Parts of the Bangladeshi capital ground to a halt for the seventh day running Saturday, as thousands of students staged protests calling for improvements to road safety after two teenagers were killed by a speeding bus.

Authorities have pleaded with demonstrators to call off protests that have nearly paralysed Dhaka and prompted foreign embassies to issue travel alerts.
Thousands of students wearing school uniforms defied rain to block major intersections in the capital from Saturday morning. 
Teens as young as 13 were seen on Dhaka's notoriously clogged roadways checking whether cars and buses had valid licenses and were in a roadworthy condition.
"We want justice," the students chanted as they gathered in some of Dhaka's main public squares. 
"We won't leave the roads until our demands are met. We want safe roads and safe drivers," said protester Al Miran. 
Anger has simmered since a speeding bus killed a boy and girl last weekend.
Bangladesh's transport sector is widely seen as corrupt, unregulated and dangerous, and as news of the teenagers' deaths became a catalyst for public anger after spreading rapidly on social media.
An insensitive comment by Shajahan Khan, a government minister with ties to powerful transport unions, poured oil onto the fire.
Khan questioned why there was such an uproar over the two Dhaka children but no reaction when 33 people were killed in an Indian bus crash the day before.
There have been widespread social media demands for the minister's resignation despite his subsequent apology.
The education ministry shut down high schools on Thursday in an effort to quell unrest, promising students their demands for road safety reforms would be considered.
Several powerful ministers pleaded with students to return to their classes, amid worries the unprecedented teen outrage could turn into widespread anti-government protests ahead of general elections due later this year.
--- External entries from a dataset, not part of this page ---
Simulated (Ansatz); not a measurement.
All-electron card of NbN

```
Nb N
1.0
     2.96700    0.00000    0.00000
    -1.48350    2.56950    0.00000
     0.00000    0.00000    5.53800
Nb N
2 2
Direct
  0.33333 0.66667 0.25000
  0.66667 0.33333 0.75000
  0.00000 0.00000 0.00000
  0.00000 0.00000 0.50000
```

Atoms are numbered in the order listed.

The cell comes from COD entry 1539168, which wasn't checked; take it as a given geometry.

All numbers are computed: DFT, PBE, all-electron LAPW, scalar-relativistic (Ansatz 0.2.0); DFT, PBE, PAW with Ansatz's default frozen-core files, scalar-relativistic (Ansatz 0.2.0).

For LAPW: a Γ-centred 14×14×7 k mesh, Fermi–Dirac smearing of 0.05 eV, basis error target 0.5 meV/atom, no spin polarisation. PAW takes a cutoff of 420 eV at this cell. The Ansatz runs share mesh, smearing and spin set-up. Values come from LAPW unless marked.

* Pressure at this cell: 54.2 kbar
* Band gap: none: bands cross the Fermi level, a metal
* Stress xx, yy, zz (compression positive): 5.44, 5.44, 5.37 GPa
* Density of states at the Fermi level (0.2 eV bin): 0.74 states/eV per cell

The government of Prime Minister Sheikh Hasina has ruled Bangladesh since 2009, but in recent months it has been shaken by mass protests demanding an end to a decades-old system of discriminatory civil service recruitment. 
Dhaka suffers from daily gridlock but congestion has been exacerbated by blockades set up across the city since Sunday.
The embassies of the US and Australia warned of significant delays and disruptions as a result of the protests across Dhaka and elsewhere in the country.